Annual vs cumulative figures
Several headline-grabbing figures we’ve seen quoted in recent weeks have a curious thing in common—it’s not immediately clear whether they are an annual amount, or cover a number of years added together.
And in the case of at least three claims from the Conservatives, the figures are in fact cumulative totals for a number of years, even though often this isn’t apparent from the way they are quoted.
The Office for Statistics Regulation (OSR) has previously raised concerns about cumulative figures being quoted without it being clear that they cover multiple years.
One prominent example is the Conservatives’ claim that a Labour government would mean a £2,000 tax rise for every working family. As we’ve said before, that figure is unreliable—but it’s also an estimate of the additional tax families would supposedly pay cumulatively over the next four years under Labour, not every single year, as some might assume.

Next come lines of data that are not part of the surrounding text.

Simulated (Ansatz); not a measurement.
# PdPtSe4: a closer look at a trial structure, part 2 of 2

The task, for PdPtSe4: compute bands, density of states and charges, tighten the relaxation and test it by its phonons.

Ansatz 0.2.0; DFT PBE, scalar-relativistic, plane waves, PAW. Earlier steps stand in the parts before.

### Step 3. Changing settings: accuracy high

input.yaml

A statement by the OSR noted “someone hearing the claim would have no way of knowing that this is an estimate summed together over four years”.
Similarly, the Conservatives’ claim that Labour’s pension plans would result in a “£1,000 retirement tax” is based on their analysis of what their “triple lock plus” policy would cumulatively save the “average pensioner” between 2025/26 and 2029/30, compared to Labour’s plans which would retain the existing rules. We’ve sometimes seen this figure quoted in ways that don’t make it clear it covers a five-year period.
And before the election was called, we saw the Conservatives claim they had pledged to increase defence spending by an “additional £75 billion” by 2030. One problem with this claim is that it assumes spending would otherwise have been frozen in cash terms, and fallen as a percentage of GDP, over the next six years. But it was also a cumulative rather than annual total, which as a 2022 House of Commons Library briefing about a similar claim noted, is “not how increases and decreases in spending are usually discussed”.
The SNP manifesto
On Wednesday, the Scottish National Party published its manifesto.
Speaking at its launch, Scottish First Minister and SNP leader John Swinney MSP claimed that Scotland “has essentially decarbonised” its electricity.
Scotland generates more renewable electricity than all the electricity it uses, but much of that renewable power is exported.
In 2023 about 65% of the electricity Scotland actually used came from renewables. Some 11% came from fossil fuels and a further 23% from nuclear power plants.
The SNP’s manifesto claims the Scottish government has “frozen council tax across Scotland”. This is true for the current financial year, but doesn’t tell the full story.
Council tax in Scotland was frozen between 2008/09 and 2016/17. It increased between 2017/18 and 2020/21 (at capped rates), before being frozen again in 2021/22. Rates generally rose in 2022/23 and in 2023/24, and were then frozen again for 2024/25. The Scottish government has not yet said if council tax will be frozen next year.